Turbulent times

By Chris Parker

United 93

United 93

Dir Paul Greengrass


United 93 is an awkward, painful film to watch. You cannot help rooting for the good guys, as in any other action film: secretly believing that finally everything will be okay. But the unavoidable awareness of what will at last happen continually bursts this time and again. The whole experience of the film is counterpointed by the impending tragic reality: it is a hopeless, wretched, powerless experience. That it has been made at all is remarkable.

A lot of the footage captured of 9/11 has never been shown, and many networks refuse to rebroadcast any of it at all. But here is a film that takes us through everything on that fourth hijacked plane: the pleasant early morning, the flight that starts normally, the seizing of the plane, the awful realisation — as text messages and phone calls start reaching the phones of passengers — that they are sat aboard what has become a giant missile.

And then the first battle in the war on terror: the passengers fighting back. Seeing all this — all this that has previously only been hinted at or described — is such a bald shock to the senses that noticing the excellence of the production is almost an accidental afterthought, and feels a little tawdry. This is partly also because director Paul Greengrass so successfully contrives a persuasive sense of veracity. There are no actors you will recognise.

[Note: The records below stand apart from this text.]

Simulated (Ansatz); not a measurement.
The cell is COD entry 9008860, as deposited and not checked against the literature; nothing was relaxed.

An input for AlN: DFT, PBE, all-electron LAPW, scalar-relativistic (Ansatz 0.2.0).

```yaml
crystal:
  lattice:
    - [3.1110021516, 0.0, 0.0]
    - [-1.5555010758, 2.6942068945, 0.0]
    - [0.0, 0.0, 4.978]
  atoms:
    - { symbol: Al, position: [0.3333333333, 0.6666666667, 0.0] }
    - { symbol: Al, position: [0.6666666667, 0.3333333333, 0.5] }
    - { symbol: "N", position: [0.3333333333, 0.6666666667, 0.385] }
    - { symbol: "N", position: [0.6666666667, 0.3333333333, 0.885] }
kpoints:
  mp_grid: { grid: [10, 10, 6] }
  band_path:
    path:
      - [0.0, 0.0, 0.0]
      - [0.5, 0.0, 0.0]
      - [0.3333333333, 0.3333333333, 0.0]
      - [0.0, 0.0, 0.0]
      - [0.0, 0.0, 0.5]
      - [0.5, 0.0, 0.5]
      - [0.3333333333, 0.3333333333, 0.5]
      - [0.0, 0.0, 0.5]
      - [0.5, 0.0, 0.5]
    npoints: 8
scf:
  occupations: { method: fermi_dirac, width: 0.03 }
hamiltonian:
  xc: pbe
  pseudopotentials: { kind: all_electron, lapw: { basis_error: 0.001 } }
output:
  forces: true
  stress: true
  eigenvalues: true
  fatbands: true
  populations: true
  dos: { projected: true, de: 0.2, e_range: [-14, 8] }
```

Indeed several characters are played by people actually involved in the events. The camera is perfectly in sync with the audience’s restless, anxious curiosity, searching and flicking about at the pace of human thought, and not in an overly stylised fashion. The dialogue has all of the ineloquence of genuine speech. This film is tragic but it is not cathartic. Aristotle, for all his wisdom, failed to foresee the era of fundamentalism. This is a film to enrage you.

Thankfully it does not skew the events in any particular way: it simply restates them, and causes us to revaluate our positions. It is a reminder not only of the heroism of the passengers aboard flight 93, but a provocation to equal moral clarity and action. All the years of accumulated analysis and satire have deadened the events of that day. Here they are back again — like lightening out of a clear sky.